In his first public speech since winning the runoff election on Saturday, Muizzu, 45, refrained from mentioning India, the only foreign country having a military presence in the island. At his rally in the island’s capital Male on Monday night, he said, “We will be sending back military forces based in the Maldives according to law, and for sure we will do that accordingly. The people who brought… military forces don’t want to send them back, but the people of the Maldives decided.”

Before outgoing President Ibrahim Mohamed Solih, Abdulla Yameen had brought the Maldives into Beijing’s shadow and borrowed extensively from China for building projects. However, under Solih the nation’s relations with its traditional patron India were adjusted.

Yameen was disqualified from last month’s election due to his criminal corruption conviction.

After winning, Muizzu, Yameen’s proxy, immediately obtained the latter’s release from the high-security Maafushi prison, where he was serving an 11-year prison sentence, and had him placed under house arrest in Male.

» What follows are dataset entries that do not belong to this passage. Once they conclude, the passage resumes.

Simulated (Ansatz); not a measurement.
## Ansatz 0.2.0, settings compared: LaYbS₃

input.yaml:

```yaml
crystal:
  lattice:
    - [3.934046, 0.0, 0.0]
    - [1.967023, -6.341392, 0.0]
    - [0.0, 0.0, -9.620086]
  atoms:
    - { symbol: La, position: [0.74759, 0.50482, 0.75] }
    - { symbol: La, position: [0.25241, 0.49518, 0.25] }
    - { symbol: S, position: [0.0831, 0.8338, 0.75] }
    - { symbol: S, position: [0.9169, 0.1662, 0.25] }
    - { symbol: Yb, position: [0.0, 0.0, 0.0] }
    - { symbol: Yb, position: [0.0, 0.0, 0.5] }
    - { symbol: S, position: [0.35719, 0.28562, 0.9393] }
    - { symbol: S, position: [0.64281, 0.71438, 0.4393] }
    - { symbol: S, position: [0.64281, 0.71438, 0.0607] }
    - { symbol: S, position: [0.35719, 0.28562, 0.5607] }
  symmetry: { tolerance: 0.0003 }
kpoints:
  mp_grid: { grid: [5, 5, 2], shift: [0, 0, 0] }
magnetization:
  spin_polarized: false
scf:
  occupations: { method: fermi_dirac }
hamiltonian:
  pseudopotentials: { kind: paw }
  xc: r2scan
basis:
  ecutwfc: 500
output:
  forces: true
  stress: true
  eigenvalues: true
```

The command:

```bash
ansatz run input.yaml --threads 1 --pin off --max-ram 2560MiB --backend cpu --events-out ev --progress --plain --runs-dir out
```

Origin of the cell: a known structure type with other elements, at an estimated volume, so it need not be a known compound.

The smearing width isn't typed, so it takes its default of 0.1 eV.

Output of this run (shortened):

Muizzu, who is also the current mayor of Male, dismissed media claims that he will be “pro-China” and stated that he will instead be “pro-Maldives.”

PM Modi stated on social media site X that New Delhi is “committed to strengthening the time-tested India-Maldives bilateral relationship.”

On Monday, China thanked Muizzu and stated that it “respects the choice of the Maldivian people”. “China is willing to work with the Maldives to consolidate the traditional friendship, deepen mutually beneficial cooperation, and push for continuous new progress,” the Chinese foreign ministry said in a statement to AFP.

Muizzu stated that his party’s reelection will “script a further chapter of strong ties between our two countries” in a meeting with Chinese Communist Party leaders last year.

US silent on Muizzu’s announcement

On Tuesday, the US administration remained silent in response to Mohamed Muiz, declaring that he would carry out his campaign pledge and start the process of expelling Indian military personnel.

“This is a matter between the Maldives and India of course. We have never tried to imply one way or the other that any country is required to make any kind of decision about the kinds of exclusionary partnerships that it enters in through its bilateral relationships, whether it be with China or the United States or India or any other country,” said Vedant Patel, the US State Department’s Principal Deputy Spokesperson, at the daily press briefing.

Also on Tuesday, the US maintained its stance on the diplomatic dispute between Canada and India over claims made by Canadian Prime Minister Justin Trudeau that New Delhi was responsible for the murder of Canadian Khalistani separatist leader Hardeep Singh Nijjar in British Columbia in June of this year. Washington has been pressuring New Delhi to assist Ottawa in its investigation of Trudeau’s claim.